The internet has long been a habitat for bots. For decades, search engines like Google have employed automated “crawlers” to build indexes, enabling websites to appear in search results. However, a new generation of crawlers designed to train generative AI is now threatening the web’s economic fabric and raising privacy concerns. While these technologies undermine numerous websites’ business models, there are evolving methods to prevent them from absorbing your material—at least to some extent.
The Race to Develop Effective Blocking Tools
One innovative approach to countering AI crawlers is to “poison” the data, making it difficult for AIs to learn. Researchers have developed blocking tools such as image filters that introduce “noise” to confuse AIs, while remaining imperceptible to human viewers. Salil Kanhere, a computer scientist at the University of New South Wales, cautions that AI developers are continually seeking ways to bypass these tools.
An Australian research team is striving to enhance these blocking mechanisms. Their early-stage research aims to create “provably unlearnable” content. Derek Wang, a computer scientist at CSIRO and collaborator on the project, explains that most existing tools are highly specific, designed to prevent a particular type of AI from training on specific content. His team has developed an algorithm that assesses how learnable any content is for any AI type.
“This itself is very significant information that can help defenders to polish and update their defenses,” Dr. Wang says.

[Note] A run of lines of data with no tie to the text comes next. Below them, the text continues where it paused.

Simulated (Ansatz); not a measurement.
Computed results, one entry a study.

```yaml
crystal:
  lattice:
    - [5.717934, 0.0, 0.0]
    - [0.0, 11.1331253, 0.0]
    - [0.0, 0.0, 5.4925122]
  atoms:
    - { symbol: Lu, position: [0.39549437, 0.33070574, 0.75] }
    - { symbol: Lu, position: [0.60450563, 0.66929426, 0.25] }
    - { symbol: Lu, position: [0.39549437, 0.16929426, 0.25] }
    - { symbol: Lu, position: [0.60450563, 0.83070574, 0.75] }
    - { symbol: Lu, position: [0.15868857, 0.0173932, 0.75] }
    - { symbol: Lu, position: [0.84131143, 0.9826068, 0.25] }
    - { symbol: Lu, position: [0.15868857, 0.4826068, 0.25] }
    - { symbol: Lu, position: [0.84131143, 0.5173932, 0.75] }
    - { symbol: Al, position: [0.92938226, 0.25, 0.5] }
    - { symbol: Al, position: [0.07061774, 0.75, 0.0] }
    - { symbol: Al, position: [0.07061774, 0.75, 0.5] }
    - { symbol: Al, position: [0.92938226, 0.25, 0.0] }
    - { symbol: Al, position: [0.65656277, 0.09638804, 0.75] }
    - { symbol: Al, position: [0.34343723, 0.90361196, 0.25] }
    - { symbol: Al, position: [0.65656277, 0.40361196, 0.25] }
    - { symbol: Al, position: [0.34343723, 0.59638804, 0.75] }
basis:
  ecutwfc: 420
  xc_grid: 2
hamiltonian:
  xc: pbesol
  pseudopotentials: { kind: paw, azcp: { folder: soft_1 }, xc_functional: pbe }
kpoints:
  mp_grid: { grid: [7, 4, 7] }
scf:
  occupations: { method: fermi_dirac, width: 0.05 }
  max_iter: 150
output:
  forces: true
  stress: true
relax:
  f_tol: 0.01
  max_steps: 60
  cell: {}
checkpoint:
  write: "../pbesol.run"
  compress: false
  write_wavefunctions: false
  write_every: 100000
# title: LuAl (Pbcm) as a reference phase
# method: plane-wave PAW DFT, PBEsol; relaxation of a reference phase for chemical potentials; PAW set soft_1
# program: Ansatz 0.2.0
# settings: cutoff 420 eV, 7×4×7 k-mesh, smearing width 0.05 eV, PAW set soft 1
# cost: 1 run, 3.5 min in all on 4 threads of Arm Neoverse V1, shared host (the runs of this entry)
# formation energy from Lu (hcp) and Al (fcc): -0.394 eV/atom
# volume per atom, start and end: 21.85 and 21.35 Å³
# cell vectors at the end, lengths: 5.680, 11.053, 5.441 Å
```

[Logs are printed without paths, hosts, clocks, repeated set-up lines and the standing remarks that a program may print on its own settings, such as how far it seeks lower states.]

The algorithm aids in constructing more robust blocking tools by obfuscating the most learnable parts of the content. The team demonstrated their algorithm by creating a noise-generating tool for images, which Dr. Wang claims can make images impenetrable to most AIs.
“Basically, our guarantee can rule out about 90 percent of attacks,” Dr. Wang states.
The team showcased their work at a conference earlier this year, and various online image creators have expressed interest in using the algorithm to protect their work. While currently focused on images, Dr. Wang notes that their base algorithm could be adapted to develop other types of blockers. However, some content, like text, may be more challenging to protect due to its reliance on fewer characters.
Switching Off AI Access to Websites
Another straightforward method to prevent crawlers from accessing content is to request them not to. Websites typically contain a robots.txt file that instructs crawlers on which pages they can access. Professor Kanhere notes that while crawlers are supposed to adhere to these instructions, compliance is not guaranteed.
Developers are working on new standards, such as the RSL Standard, which allows website owners to specify what content an AI bot can scrape and under what licensing agreements. Some providers, like Cloudflare, have begun implementing AI blockers at scale. In July, Cloudflare announced that their customers’ sites would block AI crawlers by default, offering site owners control over how their content is utilized.
“We see a real recognition of differentiated access to real-time information, data, and content as being an incredible competitive advantage for people who are building AI experiences,” says Will Allen, vice president of product at Cloudflare.
Are AI Companies Respecting These Rules?
The effectiveness of these measures depends on AI crawlers acting in good faith. Historically, AI models have accessed content without permission, using vast amounts of copyrighted works to train early models. However, Allen believes that larger models are beginning to play fair, with some AI companies contacting Cloudflare to access blocked pages.
“If they were being shady, they wouldn’t care. They would just do it,” Allen notes.
Nonetheless, crawlers can disguise themselves as human users to bypass restrictions, risking being flagged as malicious bots and blocked entirely. As AI summaries lead to declining page views, and paywalls emerge to compensate for lost ad revenue, many fear for the web’s evolving landscape.
“The internet’s an amazing, amazing invention and one of the most amazing parts of it is the fact that large parts have been open,” Allen reflects.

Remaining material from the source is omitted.